Ortelius' Map of the North Atlantic
Old color example of Abraham Ortelius's important early map of the North Atlantic, extending from Scandinavia and the Polar regions in the East, to the mythical Islands of the North Atlantic, Greenland, Iceland and North America.
Engraved by Frans Hogenberg, Ortelius' map of the North Atlantic is one of the most interesting maps to appear in an atlas. The map was influential in its treatment of the Arctic regions. The mainland of America is depicted in the north-west with the placename Estotilant. The map includes a number of mythical islands, including Frisland, Drogeo and Icaria. The map shows the influence of Mercator's wall map of 1569 and the infamous Zeno map of 1558, as well as the work of Olaus Magnus in 1539. Excellent early outline of the Scandinavian coast, bordering the Mare Congelatum, the frozen waters of the Arctic.

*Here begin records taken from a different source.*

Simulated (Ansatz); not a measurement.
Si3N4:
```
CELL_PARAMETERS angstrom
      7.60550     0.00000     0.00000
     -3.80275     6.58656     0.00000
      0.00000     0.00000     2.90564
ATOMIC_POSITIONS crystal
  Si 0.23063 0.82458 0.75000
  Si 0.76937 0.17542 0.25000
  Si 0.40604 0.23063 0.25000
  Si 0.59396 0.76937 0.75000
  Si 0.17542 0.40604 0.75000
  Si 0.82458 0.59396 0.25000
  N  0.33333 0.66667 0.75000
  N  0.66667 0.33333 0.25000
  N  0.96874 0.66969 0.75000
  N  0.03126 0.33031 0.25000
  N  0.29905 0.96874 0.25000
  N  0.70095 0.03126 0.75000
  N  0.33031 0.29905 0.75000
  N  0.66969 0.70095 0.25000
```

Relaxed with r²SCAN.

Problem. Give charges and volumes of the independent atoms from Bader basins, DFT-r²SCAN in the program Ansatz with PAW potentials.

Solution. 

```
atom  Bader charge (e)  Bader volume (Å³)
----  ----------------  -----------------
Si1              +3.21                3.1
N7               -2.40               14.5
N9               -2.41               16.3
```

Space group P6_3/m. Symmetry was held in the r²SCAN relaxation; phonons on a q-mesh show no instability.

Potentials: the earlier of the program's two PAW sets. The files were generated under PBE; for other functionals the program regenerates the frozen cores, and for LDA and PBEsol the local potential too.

On the verso a note on the nature of the cliffs is given. Includes sea monsters and sailing ships.
From Oretlius' Theatrum Orbis Terrarum, the first modern atlas.
Abraham Ortelius is perhaps the best known and most frequently collected of all sixteenth-century mapmakers. Ortelius started his career as a map colorist. In 1547 he entered the Antwerp guild of St Luke as afsetter van Karten. His early career was as a business man, and most of his journeys before 1560, were for commercial purposes. In 1560, while traveling with Gerard Mercator to Trier, Lorraine, and Poitiers, he seems to have been attracted, largely by Mercator’s influence, towards a career as a scientific geographer. From that point forward, he devoted himself to the compilation of his Theatrum Orbis Terrarum (Theatre of the World), which would become the first modern atlas.
In 1564 he completed his “mappemonde", an eight-sheet map of the world. The only extant copy of this great map is in the library of the University of Basel. Ortelius also published a map of Egypt in 1565, a plan of Brittenburg Castle on the coast of the Netherlands, and a map of Asia, prior to 1570.
On May 20, 1570, Ortelius’ Theatrum Orbis Terrarum first appeared in an edition of 70 maps. By the time of his death in 1598, a total of 25 editions were published including editions in Latin, Italian, German, French, and Dutch. Later editions would also be issued in Spanish and English by Ortelius’ successors, Vrients and Plantin, the former adding a number of maps to the atlas, the final edition of which was issued in 1612. Most of the maps in Ortelius' Theatrum were drawn from the works of a number of other mapmakers from around the world; a list of 87 authors is given by Ortelius himself
In 1573, Ortelius published seventeen supplementary maps under the title of Additamentum Theatri Orbis Terrarum. In 1575 he was appointed geographer to the king of Spain, Philip II, on the recommendation of Arias Montanus, who vouched for his orthodoxy (his family, as early as 1535, had fallen under suspicion of Protestantism). In 1578 he laid the basis of a critical treatment of ancient geography with his Synonymia geographica (issued by the Plantin press at Antwerp and republished as Thesaurus geographicus in 1596). In 1584 he issued his Nomenclator Ptolemaicus, a Parergon (a series of maps illustrating ancient history, sacred and secular). Late in life, he also aided Welser in his edition of the Peutinger Table (1598).